They don’t do it for search engine optimization. Well, not entirely anyways.

Recipes aren’t copyrightable. But, articles about a recipe are. So, everyone writes a long article talking about their recipe – then they can cease-and-desist anyone who copies that recipe as infringing on their article.

And, it’s not just recipes. For just one other example, magic tricks aren’t copyrightable, so Penn and Teller write little scenes that go with their tricks, so that if someone steals the trick, they can sue them. [This is one of the tricks they specifically wrote a story to for just this reason.](https://www.youtube.com/watch?v=SJH9iFOji_A)

Anonymous 0 Comments

Hi Everyone,

This post is rather popular and thats wonderful, to people coming to us from the front page I encourage you to look through the rules in the sidebar before participating (this is a rather strict sub).

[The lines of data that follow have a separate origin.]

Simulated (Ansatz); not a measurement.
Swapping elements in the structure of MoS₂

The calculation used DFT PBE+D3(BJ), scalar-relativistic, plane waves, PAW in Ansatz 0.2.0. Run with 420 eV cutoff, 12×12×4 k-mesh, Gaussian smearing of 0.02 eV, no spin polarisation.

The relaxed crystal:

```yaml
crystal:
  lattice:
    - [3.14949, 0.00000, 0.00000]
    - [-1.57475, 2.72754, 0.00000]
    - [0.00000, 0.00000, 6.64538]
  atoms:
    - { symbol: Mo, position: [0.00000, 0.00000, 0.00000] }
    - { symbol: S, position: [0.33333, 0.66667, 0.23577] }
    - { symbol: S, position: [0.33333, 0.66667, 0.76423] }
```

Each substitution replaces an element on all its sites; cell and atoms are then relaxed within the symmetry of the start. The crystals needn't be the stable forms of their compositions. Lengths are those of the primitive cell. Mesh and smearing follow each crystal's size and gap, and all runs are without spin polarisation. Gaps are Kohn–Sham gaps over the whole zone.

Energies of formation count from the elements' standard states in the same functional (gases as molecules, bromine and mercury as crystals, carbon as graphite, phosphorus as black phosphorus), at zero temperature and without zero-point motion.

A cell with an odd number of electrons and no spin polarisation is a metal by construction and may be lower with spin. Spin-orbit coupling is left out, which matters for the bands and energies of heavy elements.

In particular rule 3, Top level comments (replies to the post itself) must be explanations to OP. So this means no: links to add ons (or link only responses), no anecdotes about how you feel the same way, and no examples of where you have also seen this. Also no speculation about business motivations (rule 8), the question is about search engines.

If you have a particularly interesting off topic comment/link feel free to stick it as a reply to this pinned post, and let me know if you have other questions.

Also if you have suggestions for the sub we encourage you to use r/IdeasForELI5 as our idea forum.

Enjoy

Anonymous 0 Comments

It’s because legally you can copy a recipe – it is a description of a process, which is a fact. Facts cannot be copywritten.

However, the long stories and descriptions are their own intellectual property, and that cannot be legally copied to another website (not saying it doesn’t happen anyway).

So the stories become the unique bits around a recipe that’s probably on hundreds of sites. People like unique content, and so does Google.